Vendrame and Cosnefroy give the squad genuine punch in the closing kilometres. Vendrame, the Italian veteran who joined the team in the winter from Decathlon-AG2R's pre-merger structure, has spent the entire spring riding himself into the form he last showed in 2023 and produced a top-twenty at Dwars door Vlaanderen on Wednesday two weeks ago. Cosnefroy, by contrast, makes a Paris-Roubaix start nobody had pencilled in: the 30-year-old Norman is far better known for his work at Amstel Gold and Flèche Wallonne, but a long winter of dedicated cobbles preparation has left him desperate to finally ride the one Monument he has always avoided. "I am 30 years old and I have never started Roubaix," Cosnefroy said. "If I am going to do it once in my career, this is the year, with this team, with this leader."

The supporting cast is rounded out by Godon, Berthet and Vandermeeren — three riders whose roles will be entirely about positioning, protection and the brutal grind of the first ten cobbled sectors. Godon, the 2024 Brabantse Pijl winner, will pilot Naesen through the Arenberg approach; Berthet, a 24-year-old French climber turned cobbles convert, has been the team's revelation in spring training; and Vandermeeren, the youngest rider on the start sheet at 23, earns a dream Monument debut after a Belgian under-23 cobbled season that produced wins at the Tro Bro Léon under-23 and the GP Lillers junior. "I am terrified and I cannot wait," Vandermeeren admitted on the team bus in Compiègne. "Roubaix at 23 with Oliver Naesen telling you what to do — if you are not happy with that as a Belgian neo-pro, you should not be on this start line."

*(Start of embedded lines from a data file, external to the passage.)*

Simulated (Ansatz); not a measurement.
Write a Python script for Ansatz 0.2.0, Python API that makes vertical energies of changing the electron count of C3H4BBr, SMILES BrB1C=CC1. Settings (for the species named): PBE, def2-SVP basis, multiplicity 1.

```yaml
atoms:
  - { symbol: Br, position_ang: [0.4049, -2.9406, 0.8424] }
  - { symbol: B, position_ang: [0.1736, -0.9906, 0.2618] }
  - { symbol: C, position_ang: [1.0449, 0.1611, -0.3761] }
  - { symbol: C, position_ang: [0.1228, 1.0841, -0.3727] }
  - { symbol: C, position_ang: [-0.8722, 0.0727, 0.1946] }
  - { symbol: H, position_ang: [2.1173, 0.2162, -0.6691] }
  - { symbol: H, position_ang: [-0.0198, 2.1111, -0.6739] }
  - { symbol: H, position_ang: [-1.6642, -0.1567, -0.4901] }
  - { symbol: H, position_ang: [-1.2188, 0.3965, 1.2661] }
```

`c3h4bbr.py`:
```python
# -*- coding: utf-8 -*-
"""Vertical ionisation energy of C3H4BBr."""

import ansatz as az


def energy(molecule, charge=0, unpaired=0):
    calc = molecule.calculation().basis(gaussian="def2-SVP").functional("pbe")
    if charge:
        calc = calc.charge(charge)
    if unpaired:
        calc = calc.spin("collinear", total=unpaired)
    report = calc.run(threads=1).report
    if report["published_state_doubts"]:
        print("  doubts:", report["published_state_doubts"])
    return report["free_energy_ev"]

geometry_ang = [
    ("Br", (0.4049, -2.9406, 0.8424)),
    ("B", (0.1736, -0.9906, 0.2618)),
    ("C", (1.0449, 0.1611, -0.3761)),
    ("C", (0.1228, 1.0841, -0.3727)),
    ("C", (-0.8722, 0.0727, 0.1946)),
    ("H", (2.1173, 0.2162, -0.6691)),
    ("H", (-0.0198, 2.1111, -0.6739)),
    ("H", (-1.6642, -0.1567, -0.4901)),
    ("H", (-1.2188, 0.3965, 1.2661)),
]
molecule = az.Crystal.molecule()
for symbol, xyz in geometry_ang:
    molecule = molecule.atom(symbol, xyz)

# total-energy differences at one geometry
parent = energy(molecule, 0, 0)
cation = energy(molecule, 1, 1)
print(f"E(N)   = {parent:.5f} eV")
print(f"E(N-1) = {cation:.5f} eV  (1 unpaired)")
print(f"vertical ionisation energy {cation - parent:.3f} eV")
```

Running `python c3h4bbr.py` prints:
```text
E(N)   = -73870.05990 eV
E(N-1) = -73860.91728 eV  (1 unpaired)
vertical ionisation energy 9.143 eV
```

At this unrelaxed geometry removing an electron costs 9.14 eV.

For Serieys and his staff, the symbolism of running two parallel campaigns this week — the Itzulia GC defence in Spain and the Roubaix gamble in France — is exactly the point. After a decade of the team's identity being defined by what it could not do, Decathlon CMA CGM have arrived at the most important week of their season strong enough to do two things at once. "We have the rider of the spring in the Basque Country and we have a real Paris-Roubaix selection in Compiègne," Serieys said. "Five years ago we could not have said that sentence out loud."